|Directed by||Denis Sanders|
|Produced by||Terry Sanders|
|Screenplay by||Stanford Whitmore|
|Music by||Bud Shank|
|Edited by||John Hoffman|
|Distributed by||United Artists|
War Hunt is a 1962 war film directed by Denis Sanders and starring John Saxon, Robert Redford and Charles Aidman. Produced by Terry Sanders for T-D Enterprises, and released by United Artists, the film features the film debuts of Sydney Pollack and Tom Skerritt and the first major role for Redford. Redford and Pollack met on the set of the film as actors.
The National Board of Review named the film as one of the ten best films of 1962. It won the Silver Sail best feature film award at the 1962 Locarno International Film Festival and was nominated for a UN BAFTA award in 1964.
Near the end of the Korean War, a replacement, Private Loomis, is assigned to an infantry company on the front line. One night, Loomis notices a soldier, in dark clothing and face paint, leaving camp. He learns that this is Private Endore, who routinely infiltrates enemy lines. The company's commander, Captain Pratt, allows Endore to act independently because, after many of these nighttime excursions, the soldier has returned with useful information. However, Endore is also knifing to death enemy soldiers and, as Loomis himself witnesses during a night patrol, conducts an odd circle-ritual around each of his murdered victims. The other men in the company steer clear of Endore and warn Loomis, who is prone to asking probing questions, to not "mess with that guy".

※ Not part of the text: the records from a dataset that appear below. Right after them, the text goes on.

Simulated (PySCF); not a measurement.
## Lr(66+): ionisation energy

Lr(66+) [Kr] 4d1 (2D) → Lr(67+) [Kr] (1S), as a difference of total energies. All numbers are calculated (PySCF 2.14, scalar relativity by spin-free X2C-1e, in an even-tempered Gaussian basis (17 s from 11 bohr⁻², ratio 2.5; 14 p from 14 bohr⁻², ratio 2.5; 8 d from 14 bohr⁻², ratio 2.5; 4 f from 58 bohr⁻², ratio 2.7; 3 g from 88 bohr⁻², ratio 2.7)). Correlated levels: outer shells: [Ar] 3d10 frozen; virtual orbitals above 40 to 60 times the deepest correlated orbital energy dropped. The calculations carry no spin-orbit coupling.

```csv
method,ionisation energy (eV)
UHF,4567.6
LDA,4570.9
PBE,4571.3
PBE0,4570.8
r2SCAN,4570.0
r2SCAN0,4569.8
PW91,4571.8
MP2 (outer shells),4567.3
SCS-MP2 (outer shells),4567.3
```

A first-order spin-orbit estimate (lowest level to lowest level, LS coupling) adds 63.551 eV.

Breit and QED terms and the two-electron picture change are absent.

Endore's only friend is a Korean orphan, nicknamed Charlie, with whom Loomis tries to cultivate a friendship. He suggests to Endore that the boy should be placed in an orphanage where he will at least have other children around and some kind of basic lifestyle. This brings Loomis into conflict with a demonstrably psychotic Endore, who plans to remain in Korea after the war ends, and to keep Charlie with him.
The tension comes to a head when the armistice occurs. The resolution suggests that Charlie, having been influenced and given lessons in killing by Endore, will grow into the same kind of man.
The film was shot in 15 days for US$250,000. Francis Ford Coppola drove a truck in the film and associate producer Noel Black worked as an electrician. The Sanders brothers, who started in Hollywood as second unit directors of the river sequences in The Night of the Hunter, shot most of the film at night to hide their low budget.
Producer Terry Sanders sent the script to the Pentagon in the chance that the military might provide assistance. The Army replied that it objected to many portions of the script such as a private soldier being an independent professional killer with his commanding officer's approval, a scene of the captain calling a sergeant an "idiot", and scenes the Army thought "too gruesome to be in good taste".